There was tension in Ado-Ekiti, the state capital. Many schools remained shut at the opening of a new term.

Fayose's supporters  stormed the vicinity of the House of Assembly, protesting the impeachment proceedings launched by 19 All Progressives Congress (APC) lawmakers.

Fayose has been running the state with seven Peoples Democratic Party (PDP) lawmakers.

The APC lawmakers sent an impeachment notice to Fayose and his deputy, Kolapo Olusola, accusing them of gross misconduct in the performance of their official functions.

They wrote to the Chief Judge, Justice Ayodeji Daramola, after a special sitting, directing him to set up a seven-man panel to investigate the alleged gross misconduct.

Fayose, in a broadcast on Sunday, said that the Dr. Adewale Omirin-led APC Assembly members were planning to storm the complex. He urged his supporters to beseige the place and frustrate the plot to remove him from office.

The governor, who spoke in Yoruba charged PDP members, drivers, commercial motorcyclists (okada), market women and other interest groups to rise and defend the mandate they gave him at last year's election.

Peoples Democratic Party (PDP) members from all the 16 local government areas stormed the Assembly complex, vowing to stop Fayose's removal.

The PDP loyalists, who were mobilised by local government caretaker chairmen, chanted the PDP slogan - power and rained curses on the APC legislators whom they accused of harbouring plots to set the state on fire with the impeachment proceedings.

The Assembly complex was under lock and key. Heavily armed policemen blocked all the major roads linking the complex. The few vehicles that were allowed passage were thoroughly checked and passers-by frisked by security agency.

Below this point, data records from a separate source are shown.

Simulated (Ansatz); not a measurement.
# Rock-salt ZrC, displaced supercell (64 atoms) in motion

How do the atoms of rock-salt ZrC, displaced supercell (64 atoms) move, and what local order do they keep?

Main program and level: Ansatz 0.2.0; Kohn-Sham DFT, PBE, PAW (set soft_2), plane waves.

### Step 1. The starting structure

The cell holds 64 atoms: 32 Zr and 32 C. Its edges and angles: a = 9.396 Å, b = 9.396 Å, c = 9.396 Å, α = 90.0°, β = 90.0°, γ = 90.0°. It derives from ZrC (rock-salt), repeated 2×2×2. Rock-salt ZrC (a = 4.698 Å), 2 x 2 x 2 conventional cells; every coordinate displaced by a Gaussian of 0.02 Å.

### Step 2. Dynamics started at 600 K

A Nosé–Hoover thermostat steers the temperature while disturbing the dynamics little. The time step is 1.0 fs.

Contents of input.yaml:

The Assembly complex was like a marketplace when reporters visited at about 11.00 am.

Most of the civil servants working in ministries, departments and agencies with offices in nearby State Secretariat stayed away from work for what they described as 'security concerns'.

Unlike the previous protests, major roads of Ado-Ekiti were not blocked. Shops and markets were opened.But schools did not open.

Pupils and students were sent back home in Ado and Ikere.

Many parents, apparently reacting to the tension generated by Fayose's broadcast, kept their wards.

The situation affected both public and private.
Some of the few ones that opened for third term resumption had to politely send back parents and their wards, on the excuse that the coast was not yet clear as far as safety of lives and property was concerned.

A parent, Mrs. Ajoke Ifeoluwa, said she decided to keep her three children attending a prominent private secondary school in Ado-Ekiti at home because she received a text from the school authorities on Sunday, shifting the resumption date till today as a result of security concerns. Another parent said: 'What is the problem of these people?  I paid my children's fees at the bank last week, hoping that they will resume this morning only to meet the gate shut.'

The state chapter of the APC praised drivers and okada riders 'for refusing to obey Fayose's inciting order to foment trouble over alleged plan by lawmakers of the party to storm the Assembly with thugs to remove the governor'.

They said the drivers and okada riders were right to have shunned the protest so as not be used as cannon fodder 'while the governor's children are kept in safety and luxury abroad'.

APC Publicity Secretary Taiwo Olatubosun praised the transport workers for their courage and wisdom, saying it is callous for a man to put fellow human beings in harm's way over protection of his interest while keeping his own children out of danger to enjoy safety in luxury.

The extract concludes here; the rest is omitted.